Why do men lie?

27 Sep, 2015 - 02:09 0 Views
Why do men lie?

The Sunday News

men lie

Auntie Charity

IT’S time to have a frank discussion about lying and deceit. I see a lot of fears floating around in the dating world and it can be disheartening. Just last week I was faced with playing counsellor which is something I am not good at because in most cases I come out biased.

Whenever a marriage goes sour, it is almost always caused by some tiny fear, doubt, worry or insecurity that grows and festers until you feel overwhelmed by the whole ordeal. Your fears and worries compel you to confirm whether they are real or imaginary. You stop enjoying the relationship for what it is and start craving validation and confirmation that it is “the real deal.” So I received an e-mail from one of the readers, I cannot really remember who wrote first but anyway the issue was about telling an “innocent” lie.

The husband claimed the wife is always digging up and so he had told an innocent lie to shield and protect the wife so as to spare her feelings. I myself could not help in anyway and I had to let the two of them decide because this “innocent” lie had blown things out of proportion.

So after all this “drama” I was taken back to a discussion I once had with my female friends and we were coming up with all sorts of theories as to why men lie. I am definitely not supporting lies but I have since realised there is a reason men do that.

One of the reasons that popped up about why men lie was that they do not want to hurt your feelings. It turns out most women have at some point shown themselves to be a woman who gets upset and dramatic when their husbands tell them the truth, but the thing is if you do that then you are training him to say what you want to hear to keep the peace, at the best, it is sugar-coating or avoiding an unstable subject.

At worst, it is a straight up lie to avoid drama and fireworks. Sometimes we forget the obvious that men live in the mindset of wins and losses, victories and defeats.

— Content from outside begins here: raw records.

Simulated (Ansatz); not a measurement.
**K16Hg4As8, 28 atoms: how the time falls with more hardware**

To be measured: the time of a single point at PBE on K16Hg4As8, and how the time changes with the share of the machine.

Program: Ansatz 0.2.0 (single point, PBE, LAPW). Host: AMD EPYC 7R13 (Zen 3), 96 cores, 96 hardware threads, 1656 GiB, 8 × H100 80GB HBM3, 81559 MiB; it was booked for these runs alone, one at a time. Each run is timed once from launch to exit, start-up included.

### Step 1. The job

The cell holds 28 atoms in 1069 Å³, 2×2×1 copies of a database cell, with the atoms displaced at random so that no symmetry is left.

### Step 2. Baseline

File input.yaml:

What is the upside to being honest if it simply leads to a more difficult life with no perceived upside? Which brings me to my next point that men do not like the drama. Like I was saying, if not telling the truth is harmless enough and being honest will just cause drama, heartache and grief for both parties, why would a man want to do it?

Please do not get me wrong, I am not advocating for the lying behaviour and I hold honesty as a high virtue for myself, but part of looking at this requires us to be honest about human nature (men and women) as we want to make life easier for ourselves, not harder.

If you want the truth and honesty, find a way to reward that behaviour, not punish it by putting him through hell. It is an old-fashioned question that women all over the world ask “why do men lie?”

Men lie for a variety of reasons, and some are the very same reasons women lie. In actuality, we all lie at times, so do not be too hard on your man all the time and go all dramatic on him. Men quickly learn to adapt their behaviour to keep the peace. If he can tell a little white lie to avoid drama and make his life easier, why would he ever want to tell you the truth?

OK, now I want to step back because I can imagine that my points may have infuriated certain readers, who are ready to comment with things like, “Why should we have to reward him for lying? He deserves all he gets coming his way for lying.” I have also noticed that in most marriages fear of the unknown can cause problems.

Men and women have fears and those fears are greater in marriages more than ever really since there is an entire industry devoted to making sure men and women are fashioned with insecurities so that they buy certain products, (planting in and agitating for tiny insecurities is the bread and butter of the marketing world) chat history, last seen on app and facebook chat and the list goes on and on.

I know this is cliché but truly honesty is the best policy. Some people think that some lies are necessary, but in most cases it is due to the issues within yourself that you choose to lie instead of speaking the truth. I know many people will say this honesty issue goes both ways, and it absolutely does.

I just like to address one gender at a time, because I do not want anyone to try to justify their lies due to the actions of the other gender. I will address the women, because we all know that women lie too. It will be similar, but there are always some slight differences.